AAF Awareness

Late last year, the Advanced Authoring Format (AAF) Association sponsored a day-long event for post-production staff, broadcasters, programmers, tech-heads, and anyone else interested in learning more about the AAF. The program began with an overview of AAF and the AAF Association and then delved into more technical information, which included AAF use cases, real-world demos of the format in action, and technically oriented breakout sessions.

What is AAF? It is essentially a file interchange format specifically designed to move pictures, sound, and metadata from one system to another in a post-production environment. It basically “wraps” your media—including both light and dark metadata—in a format that AAF-supported products are guaranteed to understand.
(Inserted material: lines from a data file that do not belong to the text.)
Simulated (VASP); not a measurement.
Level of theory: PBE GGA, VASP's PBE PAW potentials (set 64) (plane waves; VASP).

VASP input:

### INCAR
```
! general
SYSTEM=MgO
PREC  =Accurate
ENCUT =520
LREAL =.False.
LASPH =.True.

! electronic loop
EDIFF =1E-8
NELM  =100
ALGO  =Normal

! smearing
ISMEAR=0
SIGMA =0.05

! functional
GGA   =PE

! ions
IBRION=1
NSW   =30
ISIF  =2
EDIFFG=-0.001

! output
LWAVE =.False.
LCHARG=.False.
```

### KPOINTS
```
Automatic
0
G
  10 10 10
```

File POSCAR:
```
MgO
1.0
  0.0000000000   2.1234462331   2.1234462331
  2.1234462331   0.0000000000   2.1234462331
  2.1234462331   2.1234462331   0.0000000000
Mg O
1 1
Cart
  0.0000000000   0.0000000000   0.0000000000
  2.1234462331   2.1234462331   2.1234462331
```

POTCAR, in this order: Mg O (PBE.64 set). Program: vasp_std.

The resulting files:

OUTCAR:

Because AAF is an open-source initiative, no single company owns it. It is already standardized in the SMPTE dictionary. It is free, allowing manufacturers to develop products that include AAF and charge money for them. Structured Storage comes free with Windows for both the Mac and Intel platforms. There are also free implementations of Structured Storage available for Linux and IRIX, and other implementations are under development within the association.

For the initial development of AAF, Avid contributed most of the code, Microsoft the structured storage specifications, and Quantel the AAF-to-EDL converter. Pinnacle Systems, along with AOL Time Warner, is working on an XML representation of AAF metadata. Today, numerous companies, including Discreet, Panasonic, BBC Technology, Microsoft, Sony, and Apple are developing products that support AAF.